The state of the media these days has put all of us, from consumers to brands to journalists, on edge. Consumers don’t know what to believe when it comes to news. According to Cision’s State of the Media Report, 56 percent of journalists say fake news accusations are causing audiences to become more skeptical about the content they produce.
Brands have difficulty pitching their stories. And journalists tread lightly when it comes to reporting, hoping they don’t misstep. The fact that we have a term for the problem — fake news — is an indication that something has gone seriously off the rails.
Fake news could be compared to roaches: kill one and a thousand more appear. While fake news made a big splash in the headlines with Russian hackers trying to influence the 2016 U.S. election (more on that in a minute), we’ve since seen many instances in the spotlight that have us all a little wary.
Here’s a brief overview, past and present, of fake news, as well as what PR pros can do to benefit from the current media climate.
Facebook Gets Scorched by Fake Accounts & Cambridge Analytica
Social media, particularly Facebook, has been hit hard by the fake news phenomenon. During the 2016 election, the site (Twitter, too) discovered hundreds of fake accounts set up by Russian hackers, designed to discredit Hillary Clinton and bolster Trump support.
Right around the same time, Facebook was hit from a different angle. An elections consultancy brand, Cambridge Analytica, was found to have improperly used personal data on Facebook to influence the 2016 election using fake news. As a result, Mark Zuckerberg had to face Capitol Hill to answer questions about how the social media site protected user data.
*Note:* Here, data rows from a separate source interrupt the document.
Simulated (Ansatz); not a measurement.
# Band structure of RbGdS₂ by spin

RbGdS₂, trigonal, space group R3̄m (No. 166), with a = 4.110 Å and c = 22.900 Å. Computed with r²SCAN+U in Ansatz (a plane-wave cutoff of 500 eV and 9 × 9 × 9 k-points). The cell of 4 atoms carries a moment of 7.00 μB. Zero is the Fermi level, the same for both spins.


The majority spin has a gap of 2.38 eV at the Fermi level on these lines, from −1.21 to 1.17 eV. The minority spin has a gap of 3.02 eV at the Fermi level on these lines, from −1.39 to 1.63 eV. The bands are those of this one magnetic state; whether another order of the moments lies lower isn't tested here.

Facebook is far from past this crisis. Earlier this year, the social media site removed 32 pages and fake accounts linked to a political influence campaign seeking to disrupt midterm elections. The brand has doubled its review team to combat fake accounts.
Google is Fighting Fake News
Not one to sit around, Google is also taking strides to reduce, if not eliminate, fake news in breaking news search results.
Google found out the hard way that its search algorithms couldn’t tell the difference between actual news and fake news when stories that incorrectly identified the Las Vegas shooter last year rose to the top of breaking news.
The search giant has now created an initiative to prevent this from happening again. Google News Initiative partners with approved newsrooms to ensure that the news published is authentic. This, the company hopes, will combat fake news, at least in part.
Could Censorship Be Our Friend?
In response to the overwhelming instances of fake news, we are starting to see select censorship as a strategy to combat it.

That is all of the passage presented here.